Hartnett (Migration)

Case

[2020] AATA 6009


Hartnett (Migration) [2020] AATA 6009 (22 September 2020)

DECISION RECORD

DIVISION:  Migration & Refugee Division

APPLICANT:  Mr Gavin Gerard Hartnett

CASE NUMBER:  1830464

HOME AFFAIRS REFERENCE(S):          BCC2018/2234332

MEMBER:  Susan Trotter

DATE OF ORAL DECISION:  22 September 2020 DATE OF WRITTEN STATEMENT:  6 October 2020 PLACE OF DECISION:  Brisbane

DECISION:The Tribunal remits the application for a Working Holiday (Temporary) (Class TZ) visa for reconsideration, with the direction that the applicant meets the following criteria for a Subclass 417 (Working Holiday) visa:

·cl.417.211(5) of Schedule 2 to the Regulations.

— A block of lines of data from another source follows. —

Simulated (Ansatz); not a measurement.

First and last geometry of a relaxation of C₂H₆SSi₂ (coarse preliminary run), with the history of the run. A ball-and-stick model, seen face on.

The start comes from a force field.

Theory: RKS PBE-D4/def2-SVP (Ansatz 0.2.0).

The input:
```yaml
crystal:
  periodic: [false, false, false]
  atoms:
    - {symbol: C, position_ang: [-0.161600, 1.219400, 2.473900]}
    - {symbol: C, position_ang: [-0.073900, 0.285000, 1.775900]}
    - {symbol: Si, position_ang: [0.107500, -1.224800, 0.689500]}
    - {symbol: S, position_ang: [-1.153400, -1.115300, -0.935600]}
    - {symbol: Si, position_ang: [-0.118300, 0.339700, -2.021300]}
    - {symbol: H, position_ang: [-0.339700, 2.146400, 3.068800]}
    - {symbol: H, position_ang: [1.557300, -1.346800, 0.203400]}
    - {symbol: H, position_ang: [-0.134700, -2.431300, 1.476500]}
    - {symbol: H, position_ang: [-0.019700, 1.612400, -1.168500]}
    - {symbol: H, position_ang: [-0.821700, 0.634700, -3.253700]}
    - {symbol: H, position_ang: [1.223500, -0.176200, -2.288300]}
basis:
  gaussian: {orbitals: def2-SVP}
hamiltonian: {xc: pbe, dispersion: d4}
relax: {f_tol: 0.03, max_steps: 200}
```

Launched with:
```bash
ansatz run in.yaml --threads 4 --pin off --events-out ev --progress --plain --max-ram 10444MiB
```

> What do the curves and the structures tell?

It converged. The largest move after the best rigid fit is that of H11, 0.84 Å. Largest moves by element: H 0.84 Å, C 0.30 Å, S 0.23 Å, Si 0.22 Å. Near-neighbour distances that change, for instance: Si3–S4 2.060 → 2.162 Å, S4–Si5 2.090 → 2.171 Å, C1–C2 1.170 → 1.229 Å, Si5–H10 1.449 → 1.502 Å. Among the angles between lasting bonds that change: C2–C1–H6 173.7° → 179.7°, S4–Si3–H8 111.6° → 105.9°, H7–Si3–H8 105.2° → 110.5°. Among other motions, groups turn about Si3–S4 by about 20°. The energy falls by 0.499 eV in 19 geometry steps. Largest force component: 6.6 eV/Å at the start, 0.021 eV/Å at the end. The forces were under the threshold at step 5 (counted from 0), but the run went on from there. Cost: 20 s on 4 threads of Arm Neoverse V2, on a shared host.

Statement made on 06 October 2020 at 10:35am

CATCHWORDS

MIGRATION – Working Holiday (Temporary) (Class TZ) visa – subclass 417 Visa– evidence provided regarding specified regional work–work conducted in regional Australia – decision under review remitted

LEGISLATION

Migration Act 1958, s 65

Migration Regulations 1994, Schedule 2, cls 417.111, 417.211

STATEMENT OF DECISION AND REASONS APPLICATION FOR REVIEW

  1. This is an application for review of a decision made by a delegate of the Minister for Home Affairs on 8 October 2018 to refuse to grant the applicant a Working Holiday (Temporary) (Class TZ) visa under s.65 of the Migration Act 1958 (the Act).

  1. At the hearing on 22 September 2020, the Tribunal made an oral decision. The following are the written reasons for the decision.

BACKGROUND

  1. The applicant is a (now) 28-year-old citizen of Ireland. He was the holder of a Working Holiday (Temporary) (Class TZ) visa, the same visa that is the subject of this application and known as a Subclass 417 visa, from 13 June 2017 until 27 July 2018. He applied for a second Subclass 417 visa, the visa the subject of this application, on 23 May 2018.

  1. At the time the visa application was lodged, Class TZ contained one subclass: Subclass 417 (Working Holiday). The criteria for a Subclass 417 visa are set out in Part 417 of Schedule 2 to the Migration Regulations 1994 (the Regulations). Relevantly to this case, they include cl.417.211(5).

  1. The delegate refused to grant the visa on the basis that the delegate was not satisfied that the work the applicant had carried out for IFM Services Pty Ltd was specified work as required by cl.417.211(5)(a) and that, consequently, only the 19 days specified work completed by the applicant for Finnan Solutions Pty Ltd from 1 January 2018 to 19 January 2018 in regional postcode area 4570 could be taken into account, and not the 71 days completed for IFM Services Pty Ltd in regional postcode area 4874. The delegate was therefore not satisfied that the applicant had carried out a period or periods of specified work in regional Australia equivalent to at least three months full-time work as required by cl.417.211(5)(b).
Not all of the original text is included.